The idea is to guaranteed individual and group fairness by imposing fairness constraints during representation learning. Representation learning is here understood as generating a concise and informative summary of the data, usually a non-linear low-dimensional transformation. The added benefit of this approach is that the data user is relieved of reasoning about fairness: it is the sole responsibility of the data producer. Therefore, auditing a machine learning system for fairness can be centralized (even if a representation is consumed my multiple data users), and violating fairness is effectively impossible (unless the data user can bypass the data producer and access the original data). The representation learning approach to fairness comes at the cost of less precise control over fairness/performance trade-off (as the data user is now allowed to manipulate fairness). An alternative is to jointly train and optimize for fairness or post-process a pre-trained model.
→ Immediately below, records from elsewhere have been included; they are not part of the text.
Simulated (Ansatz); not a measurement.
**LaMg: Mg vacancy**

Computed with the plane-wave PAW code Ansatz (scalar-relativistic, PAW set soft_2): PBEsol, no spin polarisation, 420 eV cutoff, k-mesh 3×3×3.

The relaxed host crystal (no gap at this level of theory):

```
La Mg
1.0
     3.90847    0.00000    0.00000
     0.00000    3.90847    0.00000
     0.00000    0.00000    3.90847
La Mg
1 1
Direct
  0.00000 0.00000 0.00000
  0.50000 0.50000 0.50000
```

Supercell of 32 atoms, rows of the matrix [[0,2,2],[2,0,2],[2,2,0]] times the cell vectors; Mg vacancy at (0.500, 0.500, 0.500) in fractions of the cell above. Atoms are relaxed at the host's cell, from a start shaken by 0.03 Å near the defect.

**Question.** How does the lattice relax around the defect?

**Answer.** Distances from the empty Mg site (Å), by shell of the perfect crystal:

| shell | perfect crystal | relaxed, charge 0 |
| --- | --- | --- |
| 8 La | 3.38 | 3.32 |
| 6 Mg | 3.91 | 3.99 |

There is an interesting relationship between fairness, representation disentanglement, and generalization. Individual fairness imposes an upper bound on generalization gap. Similarly, disentanglement correlates with fairness. Moreover, disentangled representations allow for a stronger notion of fairness — flexible fairness — meaning a representation can be adapted to be fair to a variety of protected groups and their intersections. In some settings, disentanglement allows for increasing fairness without knowing the protected attributes or can be a proxy metric for fairness.

Miscellanea

  • Anti-efficient encoding in emergent communication . While in natural languages word length follows a power law distribution (the most common words are short), languages developed by communicating neural agents are anti-efficient in the sense that most common words are long. This happens when a speaker has no physiological pressure towards brevity and a listener network displays an a priori preference for longer messages, which is not counterbalanced by a need to minimize articulatory effort on the side of the speaker. The effect is probably due to a bias for message discriminability, which correlates with message length. When a message length penalty is added to the cost, power law re-appears.
  • MixMatch: A Holistic Approach to Semi-Supervised Learning achieves impressive results in a semi-supervised setting given its simplicity. It boils down to creating proxy labels by (i) averaging softmax predictions across augmentations of unlabeled examples and (ii) sharpening the distribution to obtain a low-entropy proxy label. Subsequently, mixup is applied. The technique reportedly allows for achieving 2% error on SVNH using as little as 250 labeled examples.
  • Inducing brain-relevant bias in natural language processing models. Authors fine-tune BERT to predict, given a piece of text, the fMRI response of subjects reading that piece of text. The model generalizes across subjects and also to MEG signals.